You are viewing a plain text version of this content. The canonical link for it is here.
Posted to user@spark.apache.org by Aakash Basu <aa...@gmail.com> on 2018/05/31 09:50:45 UTC
[Suggestions needed] Weight of Evidence PySpark

Hi guys,

I'm trying to calculate WoE on a particular categorical column depending on
the target column. But the code is taking a lot of time on very few
datapoints (rows).

How can I optimize it to make it performant enough?

Here's the code (here categorical_col is a python list of columns) -

for item in categorical_col:
    new_df = spark.sql('Select `' + item + '`, `' + target_col + '`,
count(*) as Counts from a group by `'
                       + item + '`, `' + target_col + '` order by `' +
item + '`')
    # new_df.show()
    new_df.registerTempTable('b')
    # exit(0)
    new_df2 = spark.sql('Select `' + item + '`, ' +
                        'case when `' + target_col + '` == 0 then
Counts else 0 end as Count_0, ' +
                        'case when `' + target_col + '` == 1 then
Counts else 0 end as Count_1 ' +
                        'from b')

    spark.catalog.dropTempView('b')
    # new_df2.show()
    new_df2.registerTempTable('c')
    # exit(0)

    new_df3 = spark.sql('SELECT `' + item + '`, SUM(Count_0) AS Count_0, ' +
                        'SUM(Count_1) AS Count_1 FROM c GROUP BY `' +
item + '`')

    spark.catalog.dropTempView('c')
    # new_df3.show()
    # exit(0)

    new_df3.registerTempTable('d')

    # SQL DF Experiment
    new_df4 = spark.sql('Select `' + item + '` as
bucketed_col_of_source, Count_0/(select sum(d.Count_0) as sum from d)
as Prop_0, ' +
                        'Count_1/(select sum(d.Count_1) as sum from d)
as Prop_1 from d')

    spark.catalog.dropTempView('d')
    # new_df4.show()
    # exit(0)
    new_df4.registerTempTable('e')

    new_df5 = spark.sql('Select *, case when log(e.Prop_0/e.Prop_1) IS
NULL then 0 else log(e.Prop_0/e.Prop_1) end as WoE from e')

    spark.catalog.dropTempView('e')

    # print('Problem starts here: ')
    # new_df5.show()

    new_df5.registerTempTable('WoE_table')

    joined_Train_DF = spark.sql('Select bucketed.*, WoE_table.WoE as `' + item +
                          '_WoE` from a bucketed inner join WoE_table
on bucketed.`' + item +
                          '` = WoE_table.bucketed_col_of_source')
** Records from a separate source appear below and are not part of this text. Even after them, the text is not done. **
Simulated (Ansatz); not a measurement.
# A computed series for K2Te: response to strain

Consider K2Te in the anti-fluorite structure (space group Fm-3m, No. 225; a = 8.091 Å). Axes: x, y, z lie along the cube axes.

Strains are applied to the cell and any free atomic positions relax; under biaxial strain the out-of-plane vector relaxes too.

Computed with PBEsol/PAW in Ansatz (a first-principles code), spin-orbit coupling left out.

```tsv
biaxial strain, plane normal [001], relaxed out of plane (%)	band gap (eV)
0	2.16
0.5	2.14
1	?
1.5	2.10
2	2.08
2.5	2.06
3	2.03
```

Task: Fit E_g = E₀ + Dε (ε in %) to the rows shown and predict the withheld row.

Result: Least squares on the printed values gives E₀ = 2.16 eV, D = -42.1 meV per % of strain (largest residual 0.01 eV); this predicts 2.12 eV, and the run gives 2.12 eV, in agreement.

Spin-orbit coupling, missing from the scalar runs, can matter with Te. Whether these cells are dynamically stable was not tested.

    # joined_Train_DF.show()
    joined_Test_DF = spark.sql('Select bucketed.*, WoE_table.WoE as `' + item +
                          '_WoE` from test_data bucketed inner join
WoE_table on bucketed.`' + item +
                          '` = WoE_table.bucketed_col_of_source')

    if validation:
        joined_Validation_DF = spark.sql('Select bucketed.*,
WoE_table.WoE as `' + item +
                                   '_WoE` from validation_data
bucketed inner join WoE_table on bucketed.`' + item +
                                   '` = WoE_table.bucketed_col_of_source')
        WoE_Validation_DF = joined_Validation_DF

    spark.catalog.dropTempView('WoE_table')

    WoE_Train_DF = joined_Train_DF
    WoE_Test_DF = joined_Test_DF
    col_len = len(categorical_col)
    if col_len > 1:
        WoE_Train_DF.registerTempTable('a')
        WoE_Test_DF.registerTempTable('test_data')
        if validation:
            # print('got inside...')
            WoE_Validation_DF.registerTempTable('validation_data')

Any help?

Thanks,
Aakash.